I think I just figured out the title for this post.

6 thoughts on “Seydisfjordur: A Pocket of Beauty Tucked Away at the Top of the World

  1. hi Erica. I am from Australia and many many years ago (1978) I worked in seydis (as the locals call it ha ha) for 6 months. it was fantastic, one of my lifes experiences, and it looks very grown up now. there was no restaurants, cafes or pubs then but lots of young people and we made our own fun, and it was winter. thanks for the lovely post. One of the girls that was there with me married a local and they live in Auckland, new Zealand, I will send this to them. happy travels, amanda

    • I am so glad to hear this! I loved my time in Seydisfjordur and would have loved to stay longer. It must have looked like a winter wonderland in the colder months. I am glad the post brought back fond memories. Thank you for commenting!

  2. It was lovely to see this post.

    I was here just last week with my husband sitting in the exact same spot as ur coffee at Aldan for breakfast. It was our anniversary gift to each other – a roadtrip in Iceland, and the best that we could’ve asked. Seydifjordur turned out to be our fav city too and we had a tough time saying good bye to this postcard-ish destination. We stayed at the guest house right opposite the church called Vid Lonid and had a balcony room opening into the lake – the prettiest sight I have carried home with me. I highly recommend the guest house to everyone. It had just launched the night we visited. Thankfully we had made our bookings well in advance as during the summer, great accommodations get filled up fast. Talking about all this makes me want to go back again.. Already! Dream destination – Iceland!
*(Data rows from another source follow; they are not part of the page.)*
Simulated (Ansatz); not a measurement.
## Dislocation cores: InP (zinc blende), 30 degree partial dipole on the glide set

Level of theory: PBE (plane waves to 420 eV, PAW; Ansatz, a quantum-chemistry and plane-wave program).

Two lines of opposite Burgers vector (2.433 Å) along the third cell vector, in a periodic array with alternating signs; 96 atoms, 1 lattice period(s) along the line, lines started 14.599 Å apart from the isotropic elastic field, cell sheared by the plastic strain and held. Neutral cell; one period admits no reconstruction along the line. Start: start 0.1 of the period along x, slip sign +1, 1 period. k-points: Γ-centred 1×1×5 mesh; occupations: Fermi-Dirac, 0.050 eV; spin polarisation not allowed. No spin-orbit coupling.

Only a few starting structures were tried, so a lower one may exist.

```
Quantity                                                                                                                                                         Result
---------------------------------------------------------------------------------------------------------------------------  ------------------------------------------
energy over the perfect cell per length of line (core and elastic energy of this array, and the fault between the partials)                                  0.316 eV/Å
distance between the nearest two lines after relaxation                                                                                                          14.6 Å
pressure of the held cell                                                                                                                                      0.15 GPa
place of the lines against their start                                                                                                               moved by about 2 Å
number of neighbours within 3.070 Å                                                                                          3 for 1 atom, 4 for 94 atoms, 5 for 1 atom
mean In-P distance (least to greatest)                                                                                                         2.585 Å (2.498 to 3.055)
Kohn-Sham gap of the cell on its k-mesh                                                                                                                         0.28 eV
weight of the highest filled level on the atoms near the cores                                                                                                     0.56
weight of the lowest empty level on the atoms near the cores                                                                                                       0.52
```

    By the way, if you are going from the south, I would recommend the F road 939 after the town of Djupivogur in case you have a 4 wheel drive. It’s a great gravel yet picturesque drive.

    :)

    • Thank you so much for this comment! I’m so glad you know first-hand how special Seydisfjordur is too. Thank you for the tip about taking F road 939 — I hope that helps anyone planning their trip!